The team at Gizmodo has performed a bunch of tests on the new iPad 3G to see how it performs in a number of categories of interest to consumers and the user experience. Some surprising results were obtained. Read on to find out.
3G Speed Tests
The real story with iPad 3G isn’t the numbers, which you can probably predict. The iPad’s 3G speeds are solid, great even, and the gulf between loading pages over Wi-Fi and 3G is predictably vast. But even though the performance of the iPad and the 3GS over the same AT&T 3G network were almost identical, the iPad felt slow, mainly because of how much faster the iPad’s CPU can render pages. It was waiting for data that was just trickling in.
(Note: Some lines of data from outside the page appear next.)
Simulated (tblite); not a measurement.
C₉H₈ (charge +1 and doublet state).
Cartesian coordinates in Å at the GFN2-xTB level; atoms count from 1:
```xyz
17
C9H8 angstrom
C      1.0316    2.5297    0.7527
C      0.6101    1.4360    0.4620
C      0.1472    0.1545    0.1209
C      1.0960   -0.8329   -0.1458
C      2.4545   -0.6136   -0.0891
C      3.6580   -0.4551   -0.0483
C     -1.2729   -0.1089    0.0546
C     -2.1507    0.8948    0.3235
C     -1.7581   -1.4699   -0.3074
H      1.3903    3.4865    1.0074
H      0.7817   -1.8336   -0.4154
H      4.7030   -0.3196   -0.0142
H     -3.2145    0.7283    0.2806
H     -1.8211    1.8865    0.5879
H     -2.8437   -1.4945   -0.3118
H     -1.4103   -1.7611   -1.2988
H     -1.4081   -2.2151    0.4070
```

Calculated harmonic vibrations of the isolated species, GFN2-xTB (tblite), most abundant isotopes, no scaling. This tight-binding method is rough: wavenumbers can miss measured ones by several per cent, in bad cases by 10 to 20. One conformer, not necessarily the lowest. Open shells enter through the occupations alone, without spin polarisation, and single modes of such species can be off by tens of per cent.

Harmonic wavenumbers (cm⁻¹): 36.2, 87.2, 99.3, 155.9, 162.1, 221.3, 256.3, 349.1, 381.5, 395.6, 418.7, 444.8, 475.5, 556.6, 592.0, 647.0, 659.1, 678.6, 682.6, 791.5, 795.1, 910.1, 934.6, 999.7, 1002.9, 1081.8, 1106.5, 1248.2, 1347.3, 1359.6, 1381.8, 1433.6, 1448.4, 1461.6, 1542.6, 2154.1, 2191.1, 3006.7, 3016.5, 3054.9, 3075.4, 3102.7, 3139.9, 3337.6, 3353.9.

Still, it’s totally usable, and nothing quite beats the feeling of ubiquitous internet on a device like this.
We used the same battery of tests we used in our coast-to-coast mega 3G test: Speedtest.net’s iPhone app, for raw bandwidth and latency; the Hubble image index at Wikipedia, and Gizmodo for pageload; and Wikimedia’s Abell 2667 galaxy cluster photo, a 7.48MB JPEG. Between each page test, the browser cache and history is cleared. In terms of reception, signal strength has seemed equal to an iPhone 3GS at all times.
Like in our most recent nationwide 3G tests, AT&T beat the competition—in this case a Verizon MiFi, one alternative way to deliver 3G data to an iPad—in raw numbers. However, actual pageloads told a slightly different story.
The GPS results surprised us in a different way. We compared the iPad 3G to an iPhone 3GS via Google Maps, for the most fair possible comparison. First, standing outside, and then racing downtown in a cab at 30MPH.
While the iPad was much slower to pull a final GPS lock than the 3GS running iPhone OS 4.0 Beta 1—20 seconds to around 5—the relative turtle wins the more important race in the end. During our 15 minute drive, the iPad’s GPS was more accurate and consistent, tracking our progress totally smoothly and nearly instantaneously, while the iPhone occasionally fell behind, and jumped forward to catch up (not to mention losing a lock entirely a couple times). The conclusion we came to is that the iPad is slower to lock, but the lock is stronger. And when the iPad gets its own firmware update this fall, the GPS enhancement featured in the latest OS will hopefully benefit this as well.
It’s not a totally indicative test of the iPad’s GPS in some ways, because when it comes to navigation the iPad will obviously be used in completely different contexts than an phone—and because we don’t have our hands on a true navigator app for the iPad yet—but it’s interesting to note nonetheless. Still, this big tablet is as roadworthy as it needs to be, good news for when iPad car mounts go mainstream.
Signing up for 3G—at least over 3G—was weirdly agonizing. The boxes would sometimes seem unresponsive, and you have to create a new account, which I’m not entirely sure what’s tied to: your AT&T account? some Apple account? the ether? Here’s the rundown of the final details on the 3G plan, including the slightly annoying fact that the monthly fees are ongoing—you can’t pay for just one unlimited month or just 250MB, a la carte, as previously presumed. You have to cancel and re-enroll, every single time.
YouTube, noticeably crappier on 3G, which is jarring when they’re embedded in such a sharply rendered page. Netflix works over 3G, but it’s crappy lookin, like YouTube. ABC’s player refuses to play videos over 3G. We’ll see what other apps are picky about your connection through the weekend.